The recipe below is crude, yet detailed. Flour, water, salt, starter. Not only does the sourdough turn out a prettier loaf, it allows for forgiveness, happy to eat up your mistakes. I used a scale to measure out the flour, and I love it, but I don't think you have to have one for this recipe. Breadtopia has volumes of knowledge, info and videos on the subject, so please check him out if you're into the idea of learning from someone who actually knows something.
How to make Really Great, Really Wonderful No-Knead Sourdough Bread
Flour, Bread or All-Purpose (I use AP)
Mature Sourdough starter (meaning it rises and falls reliably after feeding and has been 'active' for at least a week or two)
Cornmeal or Semolina for dusting
Weigh out 16 ounces, or 3 1/2 cups of flour, in a large glass, ceramic or other, non-metal bowl.
Fill a measuring cup with 1 1/4 to 1 1/2 cups of room-temperature water. If your tap water is heavily chlorinated, use cool but recently-boiled water from a kettle, or simply let your water stand for awhile to let the chlorine evaporate.

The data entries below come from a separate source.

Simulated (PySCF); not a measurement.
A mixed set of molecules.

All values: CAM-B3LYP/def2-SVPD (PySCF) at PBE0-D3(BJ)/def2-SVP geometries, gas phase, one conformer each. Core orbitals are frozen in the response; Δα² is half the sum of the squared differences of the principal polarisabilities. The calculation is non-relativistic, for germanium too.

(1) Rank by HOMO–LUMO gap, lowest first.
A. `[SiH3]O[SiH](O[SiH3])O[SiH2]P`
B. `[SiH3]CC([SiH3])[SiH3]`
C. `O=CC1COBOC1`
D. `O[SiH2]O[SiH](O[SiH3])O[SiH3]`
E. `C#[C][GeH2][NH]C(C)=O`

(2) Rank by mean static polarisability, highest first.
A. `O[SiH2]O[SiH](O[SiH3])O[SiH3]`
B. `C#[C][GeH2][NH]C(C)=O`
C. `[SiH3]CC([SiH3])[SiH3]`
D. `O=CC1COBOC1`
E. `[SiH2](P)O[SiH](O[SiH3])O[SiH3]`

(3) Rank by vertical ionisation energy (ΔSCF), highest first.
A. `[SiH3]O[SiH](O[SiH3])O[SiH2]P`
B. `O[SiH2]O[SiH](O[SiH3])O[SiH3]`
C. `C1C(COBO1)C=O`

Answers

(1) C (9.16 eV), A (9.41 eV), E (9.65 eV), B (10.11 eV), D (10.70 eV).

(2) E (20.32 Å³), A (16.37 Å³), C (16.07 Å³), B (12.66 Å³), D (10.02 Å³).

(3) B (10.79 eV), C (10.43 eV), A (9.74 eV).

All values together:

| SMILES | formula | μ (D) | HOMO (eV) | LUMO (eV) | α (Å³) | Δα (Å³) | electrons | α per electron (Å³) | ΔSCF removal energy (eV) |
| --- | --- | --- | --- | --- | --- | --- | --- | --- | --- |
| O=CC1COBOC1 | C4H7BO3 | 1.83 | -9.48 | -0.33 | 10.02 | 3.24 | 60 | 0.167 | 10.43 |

Measure out 1/4 cup of your ripe starter, and add it to the water. Stir to combine and dissolve the starter, then pour into the bowl. Add 1 teaspoon fine salt, and mix together until a shaggy dough forms - keep stirring in large, slow strokes until the flour is combined, adding more water by the Tablespoon (up to three) if you feel you need to, just until the dough absorbs the flour. I learned from Breadtopia that doughs slacken as the flour absorbs the water and your starter, depending on the viscosity and hydration-level (If you feed it equal parts water/flour, it is 100% hydrated. Mine is around 75% hydration) will provide some moisture as well.
Once the dough is mixed, cover with a piece of cling and then a dishtowel. Leave out on your counter for 12-24 hours. I usually let it go for 14. When you uncover it the next morning, or at three in the morning if you're really into that sort of thing, it will be a bowl of bubbling, shaggy moist dough.
Now it is time to harness your inner warrior. Just go for it. Use a scraper or spatula to coax the dough out of the bowl and onto a well-floured (I use a bit of cornmeal, too) surface, trying to keep as much of the delicate structure and as many of the bubbles intact as possible. Then fold the sides of your lazy, pale friend in on-itself, like a present, like a hug using all limbs. Gently push them in, and slowly gather the ball together, turning it over so it is seam-side down, if you're feeling up for it. And you are. Dust the loaf lightly with more flour or cornmeal, cover with a towel or plastic wrap, and give it a nice long rise - about 90 minutes, turning your oven on (450F) and sliding in your dutch oven, or empty cardboard NIKE box, to heat after the first 30, for an hour total.
Transferring this dough, from the counter to the pot, is easy for me and for you too, if you just DO it. Using a bench scraper, give a confident stroke underneath the dough and lift it, cradling it in one hand and plop it into your pot - upside down if you want a loaf that dramatically splits as steam escapes.
If this all scares you, take a note from Julie and do the tuck/rise/transfer all on a piece of parchment paper. Or your birth certificate.
For a loaf like the dark, crisp loaf above, bake at 450F for 30 minutes, lid on. Remove the lid and bake for 10-20 minutes more, depending on your oven and how 'Well-Done' you like your loaf - I like a crisp, mahogany one so I leave my bread in there for 20 to 25 minutes.
Remove from the oven and cool in the pot, lid back on but only partially, for five minutes. Remove and cool completely, or at least until barely warm, on a wire rack.
And there it is. Eat while just warm, with good olive oil or a smear of butter, slice the next day for toast, and then give up the ghost, throw away the rest or make croutons, bread crumbs. Then make another loaf. And another.
Then wonder what has happened to your life.